Book: Isobel Lennart, Revised by Harvey Fierstein
Music: Julie Styne
Lyrics: Bob Merrill
Director: Michael Mayer
Reviewer: Laura Jayne Bateman
Opening in Boston in 1963, Funny Girl was initially panned by critics and failed to win a single Tony Award after transferring to Broadway. However, after a run of over 1,000 performances, the musical was immortalised on film in 1968, starring Barbra Streisand in her breakout role. Following a record-breaking run at the Menier Chocolate Factory and later at the Savoy Theatre, Michael Mayer’s new production is now on tour, and features a star-making turn from Natasha J Barnes as the eponymous ‘funny girl’.
Set in New York in the early 1900s, the musical is based on the true story of comedienne and singer Fanny Brice. Turned away from chorus lines for her ‘Jewish nose’, Fanny eventually receives her break headlining at Keeney’s, a small local theatre. After her triumphant debut, she is visited by the mysterious Nick Arnstein, a gambler and businessman, and there is instant mutual attraction. As Fanny’s star begins to rise, she is invited to headline Florenz Ziegfeld’s infamous Follies, and the musical explores the toll her stage success takes on her personal and romantic relationships.
Even without prior knowledge of Brice’s and Arnstein’s tumultuous relationship, it is clear that the clash of Brice’s independence and Arnstein’s need for control (lines such as “It’s my way or no way” strike a particularly nasty chord) will end in heartbreak. What is particularly interesting about their relationship in Funny Girl is the exploration of gender rôles and norms. It is Brice who financially supports her husband, writing him cheques to support his failing business endeavours and asking colleagues to covertly approach him with job offers. It is Arnstein’s inability to cope with his wife’s success, and his belief that it emasculates him, which finally drives them apart. This angle differentiates Funny Girl from other backstage musicals, and demonstrates its relevance to current debates surrounding masculinity and femininity, even fifty years after the show was written.
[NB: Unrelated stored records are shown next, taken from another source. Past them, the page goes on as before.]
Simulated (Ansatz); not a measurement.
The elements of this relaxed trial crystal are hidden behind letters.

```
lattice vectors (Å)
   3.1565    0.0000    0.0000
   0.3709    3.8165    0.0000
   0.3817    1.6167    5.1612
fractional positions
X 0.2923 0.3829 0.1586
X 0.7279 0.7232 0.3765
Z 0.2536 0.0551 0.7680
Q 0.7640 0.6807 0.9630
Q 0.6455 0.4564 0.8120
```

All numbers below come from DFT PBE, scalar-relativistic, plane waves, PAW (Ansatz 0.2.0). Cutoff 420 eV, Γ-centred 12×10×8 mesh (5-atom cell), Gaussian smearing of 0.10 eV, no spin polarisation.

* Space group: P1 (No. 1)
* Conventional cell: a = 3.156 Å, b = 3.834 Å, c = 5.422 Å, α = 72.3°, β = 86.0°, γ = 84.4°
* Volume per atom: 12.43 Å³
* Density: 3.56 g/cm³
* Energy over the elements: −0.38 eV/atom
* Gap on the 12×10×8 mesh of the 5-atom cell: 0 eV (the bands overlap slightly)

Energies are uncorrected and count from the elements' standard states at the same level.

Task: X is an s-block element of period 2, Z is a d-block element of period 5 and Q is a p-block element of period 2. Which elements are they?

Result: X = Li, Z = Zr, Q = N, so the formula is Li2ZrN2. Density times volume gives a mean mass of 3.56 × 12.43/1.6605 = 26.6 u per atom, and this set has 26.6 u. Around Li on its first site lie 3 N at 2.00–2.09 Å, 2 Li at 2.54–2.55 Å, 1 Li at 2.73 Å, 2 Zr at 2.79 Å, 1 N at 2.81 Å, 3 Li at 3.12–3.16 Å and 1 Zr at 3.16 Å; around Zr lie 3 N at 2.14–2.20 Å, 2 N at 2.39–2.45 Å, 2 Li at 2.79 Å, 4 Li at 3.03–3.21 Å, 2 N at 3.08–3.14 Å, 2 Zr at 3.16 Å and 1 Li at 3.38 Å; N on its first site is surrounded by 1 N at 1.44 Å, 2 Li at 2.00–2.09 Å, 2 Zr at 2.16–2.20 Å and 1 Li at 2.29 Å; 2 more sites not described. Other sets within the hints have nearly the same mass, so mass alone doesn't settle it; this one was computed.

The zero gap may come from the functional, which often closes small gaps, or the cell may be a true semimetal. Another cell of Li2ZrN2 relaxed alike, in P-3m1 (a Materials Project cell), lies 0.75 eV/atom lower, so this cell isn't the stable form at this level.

With a lively score from Jule Styne and Bob Merrill, there is plenty for the cast of twenty-two to throw themselves into. Choreographer Lynne Page employs a variety of dance styles, from ballet to tap to vaudeville, executed beautifully by the well-drilled ensemble. Joshua Lay makes a suitably morose Eddie Ryan, Fanny’s would-be suitor, and understudy Nova Skipp brings poise to the role of Fanny’s mother. Darius Campbell is in fine voice as Arnstein, if not quite charming enough to offset the character’s sliminess. But the night belongs to Barnes, who alternated the role with Sheridan Smith in the West End, and now takes it on in her own right for much of the tour. Vocally magnificent, she does full justice to well-loved numbers People and Don’t Rain on My Parade. Her comic skills are superb, coping gamely with a malfunctioning moustache in Act Two, but never allowing the humour of the piece to dull its pathos; her emotions turn on a sixpence, and her Act Two finale piece is heart-wrenching.
Michael Mayer’s well-paced direction ensures the production weaves smoothly between dialogue and song, while musical director Ben Van Tienen produces a glorious sound from his ten-piece band. Michael Pavelka’s versatile set, aided by Mark Henderson’s lighting, efficiently conjures a variety of locations, from a saloon on the Lower East Side to a grand Long Island mansion, and Matthew Wright’s costumes chart both the passage of time, and Fanny’s transition from gauche young singer to fully-fledged artist.
Funny Girl is perhaps not the most famous of the backstage musicals, and may forever be associated with Streisand’s towering screen performance. But with Barnes at the helm, this new touring production captures the sense of wonder at live performance that was integral to the real Fanny Brice’s appeal, and Barnes’ visible emotion at the curtain call seems a fitting tribute, from one gifted artist to another, to Brice’s legacy.